11.0251 LDC releases; New Chorus

Humanist Discussion Group (humanist@kcl.ac.uk)
Sat, 30 Aug 1997 08:42:15 +0100 (BST)

Humanist Discussion Group, Vol. 11, No. 251.
Centre for Computing in the Humanities, King's College London
<http://www.princeton.edu/~mccarty/humanist/>
<http://www.kcl.ac.uk/humanities/cch/humanist/>

[1] From: "David L. Gants" <dgants@parallel.park.uga.edu> (45)
Subject: New Corpus from the Linguistic Data Consortium

[2] From: "David L. Gants" <dgants@parallel.park.uga.edu> (53)
Subject: New Collection from the Linguistic Data Consortium

[3] From: "David L. Gants" <dgants@parallel.park.uga.edu> (23)
Subject: New Chorus

--[1]------------------------------------------------------------------
Date: Fri, 29 Aug 1997 18:54:33 -0400 (EDT)
From: "David L. Gants" <dgants@parallel.park.uga.edu>
Subject: New Corpus from the Linguistic Data Consortium

>> From: LDC Office <ldc@unagi.cis.upenn.edu>

Announcing a NEW RELEASE from the
LINGUISTIC DATA CONSORTIUM

Boston University Radio Speech Corpus

The Boston University Radio Speech Corpus was collected by Mari
Ostendorf of Boston University, primarily to support research in
text-to-speech synthesis, particularly generation of prosodic
patterns. The corpus consists of professionally read radio news data,
including speech and accompanying annotations, suitable for speech and
language research.

The corpus includes speech from seven (4 male, 3 female) FM radio news
announcers associated with WBUR, a public radio station. The main
radio news portion of the corpus consists of over seven hours of news
stories recorded in the WBUR radio studio during broadcasts over a two
year period. In addition, the announcers were also recorded in a
laboratory at Boston University. In this, the lab news portion, the
announcers read a total of 24 stories from the radio news portion.
The announcers were first asked to read the stories in their non-radio
style and then, 30 minutes later. to read the same stories in their
radio style.

Each story read by an announcer was digitized in paragraph size
units, which typically include several sentences. The files were
digitized at a 16k Hz sample rate using a 16 bit A/D. The paragraphs
were annotated with the orthographic transcription, phonetic
alignments, part-of-speech tags and prosodic markers. The
orthographic transcripts were generated by hand and include
indication of where the speaker took a breath. The phonetic
alignments and part-of-speech tags were generated automatically and
hand corrected. The prosodic labels were marked by hand and are
available only for a subset of the corpus.

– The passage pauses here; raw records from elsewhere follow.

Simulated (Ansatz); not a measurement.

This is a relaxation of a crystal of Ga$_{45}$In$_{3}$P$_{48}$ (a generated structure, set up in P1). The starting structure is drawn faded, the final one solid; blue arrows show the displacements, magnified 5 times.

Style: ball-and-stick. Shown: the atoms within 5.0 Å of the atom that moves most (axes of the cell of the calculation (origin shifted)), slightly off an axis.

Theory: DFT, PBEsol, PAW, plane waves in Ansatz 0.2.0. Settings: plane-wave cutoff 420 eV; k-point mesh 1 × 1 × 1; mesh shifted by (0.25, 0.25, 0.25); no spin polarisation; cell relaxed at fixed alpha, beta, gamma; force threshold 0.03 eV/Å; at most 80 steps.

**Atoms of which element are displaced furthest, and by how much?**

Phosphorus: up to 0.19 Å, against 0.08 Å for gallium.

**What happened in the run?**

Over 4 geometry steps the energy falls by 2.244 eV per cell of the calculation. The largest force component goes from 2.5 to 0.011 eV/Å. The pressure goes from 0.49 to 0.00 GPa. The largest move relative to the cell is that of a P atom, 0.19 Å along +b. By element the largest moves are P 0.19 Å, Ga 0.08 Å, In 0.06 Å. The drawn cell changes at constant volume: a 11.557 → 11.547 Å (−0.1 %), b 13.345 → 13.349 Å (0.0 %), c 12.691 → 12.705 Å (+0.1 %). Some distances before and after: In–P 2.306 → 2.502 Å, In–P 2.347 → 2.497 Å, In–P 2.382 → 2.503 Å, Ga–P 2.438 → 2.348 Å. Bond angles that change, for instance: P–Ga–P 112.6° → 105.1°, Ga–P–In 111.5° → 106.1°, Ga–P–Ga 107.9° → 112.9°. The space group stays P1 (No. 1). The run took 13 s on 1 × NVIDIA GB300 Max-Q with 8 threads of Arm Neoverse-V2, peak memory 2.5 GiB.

Institutions that have membership in the LDC for either the 1996 or
1997 Membership Year will be able to receive the BU Radio Corpus
at no additional charge, in the same manner as all other speech
corpora published by the LDC.

Nonmembers can receive a copy of this corpus for research purposes
only for a fee of US$400. If you would like to order a copy of this
corpus, please email your request to ldc@unagi.cis.upenn.edu. If you
need additional information before placing your order, or would like
to inquire about membership in the LDC, please send email or call
(215) 898-0464.

Further information about the LDC and its available corpora can be
accessed on the Linguistic Data Consortium WWW Home Page at URL
http://www.ldc.upenn.edu/. Information is also available via ftp at
ftp.cis.upenn.edu under pub/ldc; for ftp access, please use
"anonymous" as your login name, and give your email address when
asked for password.

--[2]------------------------------------------------------------------
Date: Fri, 29 Aug 1997 18:56:15 -0400 (EDT)
From: "David L. Gants" <dgants@parallel.park.uga.edu>
Subject: New Collection from the Linguistic Data Consortium

>> From: LDC Office <ldc@unagi.cis.upenn.edu>

Announcing a NEW RELEASE from the
LINGUISTIC DATA CONSORTIUM

CALLFRIEND Collection in 12 Languages
and 3 Dialect Comparisons

The CALLFRIEND project supports the development of language
identification technology. Calls were collected in the following
languages: American English, Canadian French, Egyptian Arabic, Farsi,
German, Hindi, Japanese, Korean, Mandarin, Spanish, Tamil, and
Vietnamese. Two major dialect groups were collected for English,
Mandarin, and Spanish. The dialect comparison groups include: southern
vs. non-southern American English, Caribbean Spanish vs. non-Caribbean
Spanish, and Mainland Mandarin (China) vs. Mandarin as spoken in
Taiwan.

Each CALLFRIEND language consists of 60 unscripted telephone
conversations, lasting between 5 and 30 minutes. The corpora also
include documentation describing speaker information (sex, age,
education, callee telephone number) and call information (channel
quality, number of speakers).

For each conversation, both the caller and callee are native speakers
of the designated language. All calls are domestic and were placed
inside the continental United States, Canada, Puerto Rico, or the
Dominican Republic.

Institutions that have membership in the LDC for either the 1996 or
1997 Membership Year will be able to receive the CALLFRIEND materials
at no additional charge, in the same manner as all other speech
corpora published by the LDC.

Nonmembers can purchase CALLFRIEND materials for research purposes
only. The cost of the CALLFRIEND collection is $600 per language or
per dialect. If you would like to order any of these corpora, please
email your request to ldc@unagi.cis.upenn.edu. If you need additional
information before placing your order, or would like to inquire about
membership in the LDC, please send email or call (215) 898-0464.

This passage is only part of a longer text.